0

I'm created a dedicated environment for my new project using anacoda on Windows 10. I write and run my code from Jupyter Notebook where I want to use multiprocessing but after I run even the most straightforward code from the module's documentation it gets stuck. Here's the code:

from multiprocessing import Pool

def f(x):
    return x*x

if __name__ == '__main__':
    with Pool(5) as p:
        print(p.map(f, [1, 2, 3]))

Code below also doesn't work:

p = Pool(5)
results = p.map(f, [1, 2, 3])
print(results)

Changing the environment to the base doesn't help. However, while running the code from PyCharm it works perfectly fine. Also it runs fine in Jupyter on Linux. I assume then it must be something Windows-Jupyter-related.

Versions of libraries I use:
python = 3.10.4
jupyter = 1.0.0
CPU: Intel i5 (but it shouldn't matter I think).

I've found a topic related to the same topic: Python multiprocessing on Windows 10
It's mentioned there, that it was an issue when using multiprocessing through venv but it is solved since Python 3.7.3.
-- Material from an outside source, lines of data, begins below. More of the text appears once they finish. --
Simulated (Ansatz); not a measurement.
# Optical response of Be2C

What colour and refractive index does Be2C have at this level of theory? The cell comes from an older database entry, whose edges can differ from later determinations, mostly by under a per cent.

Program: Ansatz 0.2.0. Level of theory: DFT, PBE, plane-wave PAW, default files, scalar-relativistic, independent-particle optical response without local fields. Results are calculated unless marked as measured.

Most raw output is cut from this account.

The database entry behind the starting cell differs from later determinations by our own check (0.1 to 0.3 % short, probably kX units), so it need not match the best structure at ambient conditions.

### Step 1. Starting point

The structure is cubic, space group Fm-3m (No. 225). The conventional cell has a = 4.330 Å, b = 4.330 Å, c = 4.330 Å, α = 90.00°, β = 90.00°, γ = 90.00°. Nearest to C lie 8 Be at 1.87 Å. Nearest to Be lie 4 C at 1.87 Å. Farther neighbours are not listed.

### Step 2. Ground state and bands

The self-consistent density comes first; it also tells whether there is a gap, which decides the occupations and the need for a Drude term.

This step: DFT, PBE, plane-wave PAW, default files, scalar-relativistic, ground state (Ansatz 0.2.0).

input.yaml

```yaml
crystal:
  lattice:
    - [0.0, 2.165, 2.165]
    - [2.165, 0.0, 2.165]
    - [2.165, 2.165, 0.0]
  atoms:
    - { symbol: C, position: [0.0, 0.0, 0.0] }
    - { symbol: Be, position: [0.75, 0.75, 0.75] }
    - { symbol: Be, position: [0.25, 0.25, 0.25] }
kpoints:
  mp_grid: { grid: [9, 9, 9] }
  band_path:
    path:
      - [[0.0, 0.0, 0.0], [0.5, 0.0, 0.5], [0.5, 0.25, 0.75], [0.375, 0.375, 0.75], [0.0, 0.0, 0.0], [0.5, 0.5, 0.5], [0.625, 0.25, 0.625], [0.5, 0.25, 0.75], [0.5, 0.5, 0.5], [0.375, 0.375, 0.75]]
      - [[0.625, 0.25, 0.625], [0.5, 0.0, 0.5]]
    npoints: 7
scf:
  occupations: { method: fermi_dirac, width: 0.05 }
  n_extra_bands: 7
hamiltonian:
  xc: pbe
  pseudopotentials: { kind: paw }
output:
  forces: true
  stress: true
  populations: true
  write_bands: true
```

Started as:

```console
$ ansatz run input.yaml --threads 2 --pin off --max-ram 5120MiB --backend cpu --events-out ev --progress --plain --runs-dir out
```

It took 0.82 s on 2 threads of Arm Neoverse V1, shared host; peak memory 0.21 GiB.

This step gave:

Any ideas on how to solve the issue? Any workarounds?

Roberto
  • 649
  • 1
  • 8
  • 22
  • 1
    Is this code in a file or are you running it in the read-eval-print loop? The latter won't work. – Frank Yellin Jul 17 '22 at 16:59
  • @FrankYellin This code is as shown here, placed directly in a cell in Jupyter Notebook. – Roberto Jul 17 '22 at 17:37
  • @Roberto in jupyter (or any other interactive session) the target function must be in a separate library so it can be imported. There is no "main" file to import in an interactive session. There are a bunch of 3rd party libraries that seek to sidestep this issue (`multiprocess` for example), but the fact of the matter is that using "spawn" to create a new process (rather than fork: look it up) is not broadly compatible with interactive interpreters. It is intended that you save a .py file and execute it from a terminal – Aaron Jul 17 '22 at 20:04
  • Listen to @aaron and me. multiprocessing only works in specific environments. The newly created methods need to have a file to read that has the code it is to execute. – Frank Yellin Jul 18 '22 at 00:09
  • @Aaron I've just tested the same code on Linux (edits in the question) and it works fine there - on Jupyter. I also unwrapped the code (the second example). If this is an issue only on Windows maybe it's worth raising an issue on GitHub? – Roberto Jul 18 '22 at 05:53
  • This is just how multiprocessing works. It's not an issue to be raise on github. Jupyter is an interactive environment, and multiprocessing is just not compatible with interactive sessions when "spawn" is the startmethod. it's even in the official [documentation](https://docs.python.org/3/library/multiprocessing.html#using-a-pool-of-workers): "Note Functionality within this package requires that the `__main__` module be importable by the children." It works on linux because the default startmethod is "fork". – Aaron Jul 18 '22 at 17:04
  • your second attempt at getting rid of `if __name__ == "__main__":` is going the wrong direction. Keep that, and define `f` in an external .py file, import it, then pass it to `pool.map`. The target function must be imported from a .py file; .ipynb (notebook) is not suitable. – Aaron Jul 18 '22 at 17:07
  • @Aaron Thank you for the explanation. I've never paid attention to what startmethod is used. Now, I see a difference. – Roberto Jul 18 '22 at 19:47
  • @Roberto Fork mostly exists for legacy reasons... It's technically faster, and technically has the ability to save memory usage (both have their caveats in reality). The downside is that fork does not play nice with threads, and more things than you might assume are multi-threaded under the hood. Spawn offers a clean environment for the child process to start up, but that means everything must be imported because nothing was copied from the main process. – Aaron Jul 18 '22 at 20:02

0 Answers0